Source code for kingfisher_scrapy.downloadhandlers

# https://docs.scrapy.org/en/latest/topics/download-handlers.html
import asyncio
import logging

from curl_cffi import requests
from curl_cffi.const import CurlIpResolve, CurlOpt
from curl_cffi.requests.exceptions import RequestException, Timeout
from scrapy.exceptions import DownloadFailedError, DownloadTimeoutError
from scrapy.http import Headers
from scrapy.responsetypes import responsetypes

logger = logging.getLogger(__name__)



[docs]
class CurlImpersonateDownloadHandler:
    """
    A download handler that uses ``curl_cffi`` to impersonate a browser's TLS/JA3 fingerprint.

    Some sites use an anti-bot service (like Cloudflare) that rejects Scrapy's default Twisted client by its TLS/JA3
    fingerprint. ``curl_cffi`` reproduces a real browser's fingerprint.

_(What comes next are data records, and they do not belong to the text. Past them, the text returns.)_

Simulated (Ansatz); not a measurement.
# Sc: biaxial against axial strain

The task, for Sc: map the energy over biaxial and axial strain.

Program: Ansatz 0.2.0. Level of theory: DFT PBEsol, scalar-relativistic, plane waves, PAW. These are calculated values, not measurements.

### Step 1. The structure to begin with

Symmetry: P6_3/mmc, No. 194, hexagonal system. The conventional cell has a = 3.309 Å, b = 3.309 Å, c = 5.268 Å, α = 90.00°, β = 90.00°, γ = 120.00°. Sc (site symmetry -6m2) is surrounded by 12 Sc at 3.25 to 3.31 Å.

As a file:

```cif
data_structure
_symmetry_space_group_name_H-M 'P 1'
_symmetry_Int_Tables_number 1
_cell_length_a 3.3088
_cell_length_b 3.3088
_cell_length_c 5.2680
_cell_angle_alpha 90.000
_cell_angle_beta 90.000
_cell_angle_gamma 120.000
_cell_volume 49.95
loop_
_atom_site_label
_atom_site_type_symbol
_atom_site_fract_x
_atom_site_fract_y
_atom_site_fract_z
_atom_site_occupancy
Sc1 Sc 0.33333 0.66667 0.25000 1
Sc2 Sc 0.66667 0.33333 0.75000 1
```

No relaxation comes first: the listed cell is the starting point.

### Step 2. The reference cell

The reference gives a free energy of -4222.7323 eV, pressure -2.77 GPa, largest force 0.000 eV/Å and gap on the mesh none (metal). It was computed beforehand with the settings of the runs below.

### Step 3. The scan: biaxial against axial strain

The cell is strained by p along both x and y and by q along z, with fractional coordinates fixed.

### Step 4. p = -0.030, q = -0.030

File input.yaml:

    To use it for a spider, override the ``https`` (and/or ``http``) handler in the spider's ``custom_settings``:

    .. code-block:: python

       custom_settings = {
           "DOWNLOAD_HANDLERS": {
               "https": "kingfisher_scrapy.downloadhandlers.CurlImpersonateDownloadHandler",
           },
       }

    And optionally:

    -  Set the ``CURL_IMPERSONATE`` setting to a `browser profile <https://github.com/lexiforest/curl_cffi#sessions>`__.
       Choose a specific version (like ``"chrome146"``) for a consistent fingerprint across ``curl_cffi`` upgrades.
    -  Set the ``CURL_IP_VERSION`` setting to ``"4"`` or ``"6"`` for a consistent version across requests. If unset,
       ``curl_cffi`` chooses.
    """

    lazy = True

    IP_RESOLVE = {"4": CurlIpResolve.V4, "6": CurlIpResolve.V6}

    def __init__(self, settings):
        self.impersonate = settings.get("CURL_IMPERSONATE") or "chrome"
        self.ip_resolve = self.IP_RESOLVE.get(settings.get("CURL_IP_VERSION"))


[docs]
    @classmethod
    def from_crawler(cls, crawler):
        return cls(crawler.settings)



[docs]
    async def download_request(self, request):
        return await asyncio.to_thread(self._download, request)



[docs]
    async def close(self):
        pass


    def _download(self, request):
        kwargs = {
            "method": request.method,
            "url": request.url,
            # curl_cffi expects a plain dict of strings. Join multi-valued headers like Scrapy's HTTP/1.1 handler.
            "headers": {key.decode(): b", ".join(values).decode() for key, values in request.headers.items()},
            "data": request.body,
            "impersonate": self.impersonate,
            # Let Scrapy's RedirectMiddleware handle redirects.
            "allow_redirects": False,
        }
        # Scrapy sets the download_timeout meta from the DOWNLOAD_TIMEOUT setting.
        if timeout := request.meta.get("download_timeout"):
            kwargs["timeout"] = timeout
        # curl_cffi must ignore the http_proxy and https_proxy environment variables, unless HTTPPROXY_ENABLED is True.
        proxy = request.meta.get("proxy") or ""
        kwargs["proxies"] = {"http": proxy, "https": proxy}
        # Force the IP version, so that the request uses, e.g., the same version that solved a Cloudflare challenge.
        if self.ip_resolve is not None:
            kwargs["curl_options"] = {CurlOpt.IPRESOLVE: self.ip_resolve}

        try:
            response = requests.request(**kwargs)
        # Translate curl_cffi exceptions to Scrapy exceptions.
        except Timeout as exception:  # Timeout is a subclass of RequestException.
            raise DownloadTimeoutError(str(exception)) from exception
        except RequestException as exception:
            raise DownloadFailedError(str(exception)) from exception

        # curl_cffi already decompressed the body, so drop Content-Encoding (and the now-incorrect Content-Length), to
        # stop Scrapy's HttpCompressionMiddleware from trying to decompress it again (raising BadGzipFile).
        headers = Headers(
            [
                (name, value)
                for name, value in response.headers.multi_items()
                if name.lower() not in ("content-encoding", "content-length")
            ]
        )
        response_class = responsetypes.from_args(headers=headers, url=response.url, body=response.content)
        return response_class(
            url=response.url,
            status=response.status_code,
            headers=headers,
            body=response.content,
            request=request,
        )